3 Replies Latest reply: Apr 11, 2012 11:49 PM by User738616-Oracle RSS

    Extend or storage disabled member for application to connect to Coherence?

    925504
      Hi.
      We've a java application that should heavily use cached data stored in Coherence. Currently we are deciding on a best way to connect the application to the Coherence cluster to get minimum latencies/best performance (maybe impossible, but...). Our application should handle thousands of simultaneous requests per second to retrieve clients data. We already decided to use distributed cache with storage enabled nodes, the question is whenever we should make the application as a storage disabled member of Coherence cluster with near cache, or to use Coherence Extend also with near cache. We are going to deploy application in the same data center, as Coherence cluster, and maybe on the same machines, to reduce latency.

      The reason we are choosing between storage disabled membership and using Coherence Extend is that we don't want to affect Coherence cluster if when our application is storage disabled member and starts misbehave (for example because of long GC pauses) Coherence will think that application node is dead and possible this will affect performance of Coherence cluster due to rebalancing.

      My question, is this really an issue if storage disabled node is considered dead because of long GC pauses and what effect this will cause on other members of the cluster?

      Thanks in advance!
        • 1. Re: Extend or storage disabled member for application to connect to Coherence?
          User738616-Oracle
          Hi,
          My question, is this really an issue if storage disabled node is considered dead because of long GC pauses and what effect this will cause on other members of the cluster?
          Every member of the cluster (storage disabled/enabled) node has the knowledge of the hash bucket used to determine where the data for a key is stored. On reconnect this knowledge has to be initialised again. Also, long full GC cycles will trigger a lot of communication within the cluster members for identifying the death of the cluster member which is critical for Coherence to function correctly.

          If you can be certain about the duration of the longest GC you can configure Coherence (heartbeat/timeout) parameters to handle GCs more gracefully. The downside would be that the Coherence would not detect even storage node failure for the specified duration.

          If your storage disabled nodes will run full GCs very frequently then, I would suggest you to use Extend and compromise on performance for stability.

          Hope this helps!

          Cheers,
          NJ
          • 2. Re: Extend or storage disabled member for application to connect to Coherence?
            user10714864
            Assuming I have an application server which also happens to be a "storage enabled" cluster member, how do i access a distributed cache from within the application? Should I still go with the TCP Extend proxy via the remote-scheme configuration? To put it in a different way, can there ever be a NON TCP Extend client, connecting to the cluster cache nodes directly if they are co-located with the cache nodes (same switch, same servers)?
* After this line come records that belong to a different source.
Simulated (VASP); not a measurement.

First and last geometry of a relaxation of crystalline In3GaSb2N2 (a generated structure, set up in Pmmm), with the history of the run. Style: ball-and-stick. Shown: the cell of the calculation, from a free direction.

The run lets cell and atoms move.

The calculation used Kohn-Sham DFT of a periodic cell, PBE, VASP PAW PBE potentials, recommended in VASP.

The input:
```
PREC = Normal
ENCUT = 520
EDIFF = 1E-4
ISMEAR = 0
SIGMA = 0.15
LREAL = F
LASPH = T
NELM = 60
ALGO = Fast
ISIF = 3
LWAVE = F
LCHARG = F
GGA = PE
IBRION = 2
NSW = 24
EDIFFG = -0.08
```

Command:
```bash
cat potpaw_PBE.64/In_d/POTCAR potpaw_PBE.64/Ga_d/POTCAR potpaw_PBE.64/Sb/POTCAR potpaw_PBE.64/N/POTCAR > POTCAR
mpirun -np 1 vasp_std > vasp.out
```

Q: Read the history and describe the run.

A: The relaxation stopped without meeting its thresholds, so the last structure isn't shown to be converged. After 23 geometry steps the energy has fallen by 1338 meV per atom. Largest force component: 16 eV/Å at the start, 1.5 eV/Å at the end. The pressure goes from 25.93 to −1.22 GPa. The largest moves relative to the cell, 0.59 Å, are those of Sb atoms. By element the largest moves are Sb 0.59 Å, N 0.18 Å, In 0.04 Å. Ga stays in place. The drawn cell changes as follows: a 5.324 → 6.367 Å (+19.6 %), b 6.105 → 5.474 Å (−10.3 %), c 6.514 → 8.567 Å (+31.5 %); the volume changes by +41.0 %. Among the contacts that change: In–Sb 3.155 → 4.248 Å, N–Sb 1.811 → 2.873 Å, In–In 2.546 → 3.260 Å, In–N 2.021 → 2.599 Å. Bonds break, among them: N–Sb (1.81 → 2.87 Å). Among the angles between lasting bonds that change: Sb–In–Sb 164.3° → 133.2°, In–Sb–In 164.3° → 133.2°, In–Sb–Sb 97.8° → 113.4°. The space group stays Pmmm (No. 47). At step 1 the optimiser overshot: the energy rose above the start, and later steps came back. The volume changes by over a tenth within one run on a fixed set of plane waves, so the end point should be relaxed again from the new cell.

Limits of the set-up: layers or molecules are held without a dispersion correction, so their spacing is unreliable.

            I understand that there are pros and cons as you mentioned in your reply (Long GC pauses, cluster reblancing etc), but if we could tune the JVM to minimize those pauses, what other issues should we think about? We are trying to minimize latency (since it is TCMP within the cluster members) and at the same time trying to remove the extra hop to connect to the extend proxy.

            Please advise.

            Edited by: user10714864 on Apr 11, 2012 7:26 PM
            • 3. Re: Extend or storage disabled member for application to connect to Coherence?
              User738616-Oracle
              Hi,
              Assuming I have an application server which also happens to be a "storage enabled" cluster member, how do i access a distributed cache from within the application? Should I still go with the TCP Extend proxy via the remote-scheme configuration? To put it in a different way, can there ever be a NON TCP Extend client, connecting to the cluster cache nodes directly if they are co-located with the cache nodes (same switch, same servers)?
              If you application server resides in the same subnet and is a good citizen (small GC pauses and so on) then you need not and should not use TCP Extend.
              I understand that there are pros and cons as you mentioned in your reply (Long GC pauses, cluster reblancing etc), but if we could tune the JVM to minimize those pauses, what other issues should we think about? We are trying to minimize latency (since it is TCMP within the cluster members) and at the same time trying to remove the extra hop to connect to the extend proxy.
              I would recommend you to make your application server as part of cluster as storage disabled member (no storage and no TCP Extend overhead) provided you can tune your applications properly.

              Hope this helps!

              Cheers,
              NJ